What does SEO mean and why does my website need it

What does SEO mean and why does my website need it?

SEO stands for Search Engine Optimization , everyone seems to have heard and uses the term “SEO” but many do not know what SEO means.

Why do I need SEO for my website?

SEO is what web designers do to make your website more attractive to search engines, most often Google, come along to index and rank your website. SEO has been around since the early days of web design, however a lot has changed since then. Only after the web started to become much more competitive did the phrase “SEO” start to attract attention. Companies, anxious to compete on the web, desiring first page rankings on Google became desperate to learn what could be done to influence the rankings. Seemingly overnight, many so-called SEO “experts” started to appear until SEO itself became a profession all to itself.

Back in the day SEO meant things like…

Keyword stuffing:

If you wanted to rank highly in early search engines, especially the late ’90s into the early 2000s, keyword stuffing was a real tactic that really did have effectiveness. So SEOs would cram keywords into all sorts of tags and locations.

Using a bunch of different variants and slight keyword variants:

So if I’m targeting the word blue watches, I would have blue watch, blue watches, blue watch accessory, blue watch accessories, blue watches accessory, blue watches accessories, ridiculous little variants on plurals because the search engines were not great at figuring out that all these things sort of had the same intent and meant the same thing. So raw, rough keyword matching, exact keyword matching was part of SEO.

 Keyword use in every tag possible:

If there was a tag, you’d cram keywords into it.

 Domain name and subdomain keyword use:

So this is why you saw that brands would be outranked by, to use our example, blue-watch-accessories.bluewatchaccessories.info, that kind of silly stuff would be ranking. Some of it even maintained for a while.

 SEO writing was writing for engines and then trying not to annoy users. So, a lot of the time, people would want to cloak. They’d want to show one set of content to the search engines and another set to searchers, to actual users, because they knew that if they showed this dense, keyword-stuffed content to users, they’d be turned off and they wouldn’t find it credible and they’d go somewhere else.

Along with these practices came a vast amount of shady companies promising totally fantastic and outrageous claims such as “we can get your website on the front page of Google – guaranteed”.

Why “black hat” SEO is still rampant:

Although Google through it’s various algorithm implementations has caught on to most of the tricks and penalized or even banned websites for using these methods, there are still some debatable practices still in place such as PBN’s (private blog networks) and link buying.
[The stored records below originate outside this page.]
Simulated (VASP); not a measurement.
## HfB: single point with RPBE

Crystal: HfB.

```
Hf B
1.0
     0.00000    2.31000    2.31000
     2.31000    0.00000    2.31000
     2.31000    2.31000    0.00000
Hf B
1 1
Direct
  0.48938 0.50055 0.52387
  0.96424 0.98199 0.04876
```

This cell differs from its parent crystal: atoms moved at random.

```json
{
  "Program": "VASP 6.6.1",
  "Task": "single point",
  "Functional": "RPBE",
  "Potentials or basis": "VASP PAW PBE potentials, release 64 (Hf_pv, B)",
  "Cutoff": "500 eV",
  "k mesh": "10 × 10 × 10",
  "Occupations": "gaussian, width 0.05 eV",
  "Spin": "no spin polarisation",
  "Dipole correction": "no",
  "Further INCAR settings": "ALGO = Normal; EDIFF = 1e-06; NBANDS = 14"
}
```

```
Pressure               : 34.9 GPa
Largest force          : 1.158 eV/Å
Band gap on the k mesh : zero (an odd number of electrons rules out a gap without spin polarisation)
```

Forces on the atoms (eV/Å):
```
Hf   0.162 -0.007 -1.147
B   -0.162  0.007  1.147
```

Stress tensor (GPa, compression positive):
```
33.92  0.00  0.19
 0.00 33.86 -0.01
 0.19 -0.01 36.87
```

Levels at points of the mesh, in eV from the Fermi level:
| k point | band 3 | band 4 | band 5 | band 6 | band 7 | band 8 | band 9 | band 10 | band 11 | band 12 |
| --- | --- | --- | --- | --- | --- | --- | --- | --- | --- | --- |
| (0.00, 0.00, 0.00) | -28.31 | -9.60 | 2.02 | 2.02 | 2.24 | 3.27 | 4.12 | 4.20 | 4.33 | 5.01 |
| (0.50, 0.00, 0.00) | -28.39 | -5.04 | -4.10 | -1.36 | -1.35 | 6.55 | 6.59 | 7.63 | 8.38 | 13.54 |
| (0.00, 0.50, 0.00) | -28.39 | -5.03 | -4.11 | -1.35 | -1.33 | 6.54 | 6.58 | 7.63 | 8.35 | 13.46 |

Jump forward to 2018 and we’re asking what does writing for SEO mean? Well, a bunch of things.

 What matters most is solving the searcher’s query!

Because engines have gotten so much better, Google in particular, but Bing as well, they have gotten better at solving the searcher’s task, helping them accomplish the thing that they wanted to accomplish, the writing that does the best job of solving the searcher’s task tends to be the most highly prized. You can sometimes get to the top of the search results, but you will almost certainly invariably be taken out by someone who does a great job of solving the searcher’s query.

Intent matching matters a lot more in 2018 than exact keyword matching.

Today, no credible SEO would tell you to create a page for blue watch and blue watches or blue watch accessories and blue watch accessory or even blue timepieces and blue watches. If many keywords share the same intent they should be within a single page that serves that intent and all of the keywords or at least many of the keywords that that intent is represented by. Each page should have a unique intent with a unique target and different keywords.

Only a few tags are still absolutely crucial to doing SEO correctly.

So SEO writing today, there are really only two that are not very fungible. Those are the title element and the body content. And this is because of search engines as well as searchers. There are a few other tags that are nice to have in 2018 still. Those include:

  • Headline tags (the H1, the H2),
  • URL field
  • Meta descriptions.
  • The image alt attribute.

Employing words, phrases, and concepts that Google’s identified as sort of commonly associated with the query.

This can provide a significant page boost. The user experience of the writing and content matters more than ever, and that is due to engagement metrics Essentially, Google is able to see that people who click on a particular result are less likely to click the back button and choose a different result or more likely to stay on that page or site and engage further with that content and solve their whole task. That is a good sign to Google, and they want to rank more of those.

So bottom line SEO is 2018 is about meeting the needs of your searcher by providing quality and rich content on your pages. We recommend selecting one keyword phrase to target per page and then writing content that directly correlates to this phrase. Ensure your content is unique, includes media and include external links to useful resources and non-competitors when relevant.